Wall Streeters are trying to teach universities a lesson, but may provide them with a broader understanding of economics instead. Billionaire investors Marc Rowan and Bill Ackman are enraged over controversial positions on the Middle East at their respective alma maters, the University of Pennsylvania and Harvard. In doing so, they have drawn attention to the unsavory money-go-round in U.S. higher education and provided an opportunity for the system to become a freer market.
Leading American colleges are powered by affluence. The median family income for Harvard students is nearly $169,000, or about 2.5 times the U.S. average. Fewer than 2% of graduates came from poor upbringings and went on to become wealthy, according to Opportunity Insights, a research group at Harvard. Basically, the university is fully aware the rich help the rich stay rich.
Efforts have been made to change, including by rejecting the standardized testing that favors applicants who can, among other things, afford pricey preparation courses. Stockpiles of cash donated by Rowan, Ackman and other alumni also should theoretically make such institutions more accessible, but haven’t. The fair value of Harvard’s roughly $50 billion endowment is nearly twice as much as it was in 2009. Yet tuition and fees, at almost $75,000 annually, have increased by 58% over the same span, faster than the wider rate of inflation.
One reason is the willingness of attendees to borrow heavily for a diploma. Top-notch colleges have the luxury of abiding such debt partly because of the supply and demand curve taught in Economics 101. The eight Ivy League schools, for example, accept fewer than 6% of applicants. Many don’t pay full fare out of pocket to matriculate, but their family wealth suggests there’s more work to do.
Investment firms, like Rowan’s Apollo Global Management (APO.N) and Ackman’s Pershing Square, exacerbate the problem. Elite universities funnel many graduates to lucrative careers in finance and consulting, and studies have shown that social class often predetermines success. Roughly 30% of students from the Harvard class of 2022 earn more than $110,000; many will inevitably send checks back to Cambridge, Massachusetts.
These donations sustain the vicious loop, in part by providing access to the best students and teachers. Rowan and Ackman being irked by the universities supporting an event with antisemitic speakers and student groups blaming Israel for the Hamas attacks suggests academic prestige has its limits, however. And yet Rowan urging fellow grads to stop sending money might helpfully force colleges to rethink their business models.

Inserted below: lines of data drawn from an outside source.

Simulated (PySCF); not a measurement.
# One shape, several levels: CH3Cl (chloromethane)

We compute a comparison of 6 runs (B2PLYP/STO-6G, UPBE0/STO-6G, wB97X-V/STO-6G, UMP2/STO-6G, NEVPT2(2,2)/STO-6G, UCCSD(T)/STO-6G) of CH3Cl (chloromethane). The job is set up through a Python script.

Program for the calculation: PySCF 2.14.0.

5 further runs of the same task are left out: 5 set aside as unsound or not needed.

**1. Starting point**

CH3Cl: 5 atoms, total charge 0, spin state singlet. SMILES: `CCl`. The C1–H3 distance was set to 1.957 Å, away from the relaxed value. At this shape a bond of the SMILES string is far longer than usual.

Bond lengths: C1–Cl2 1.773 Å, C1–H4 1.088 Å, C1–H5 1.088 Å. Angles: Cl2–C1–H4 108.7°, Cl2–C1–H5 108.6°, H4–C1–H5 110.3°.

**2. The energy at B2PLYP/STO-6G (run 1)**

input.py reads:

Ideally, Ivory Towers would price education closer to its actual value rather than what people are willing to pay. Merit might carry more weight than wealth. Students could seek jobs based on skills and interests rather than future earnings potential. In the end, it would help curb some of the undue power wielded by the upper class.
Apollo Global Management Chief Executive Marc Rowan has called on University of Pennsylvania President Liz Magill and Chair of the Board of Trustees Scott Bok to resign over a decision to allow antisemitic speakers at a university-supported Palestine Writers Literary Festival.
Rowan, who also urged fellow alumni to stop making donations, on Oct. 11 made public an op-ed he wrote for the student newspaper that went unpublished. He is chairman of the board of advisors at Penn’s business school, Wharton.
Since then, other large donors including Renaissance Technologies’ David Magerman, Estee Lauder heir Ronald Lauder and politician Jon Huntsman have said they will withdraw their funding.
Separately, former Treasury Secretary Larry Summers and Pershing Square founder Bill Ackman have criticized Harvard University after it failed to distance itself from a group of students who blamed Israel for the Hamas attacks against the country.
Ackman is demanding that Harvard release the names of students behind organizations that signed a letter saying they hold the “Israeli regime entirely responsible for all unfolding violence.”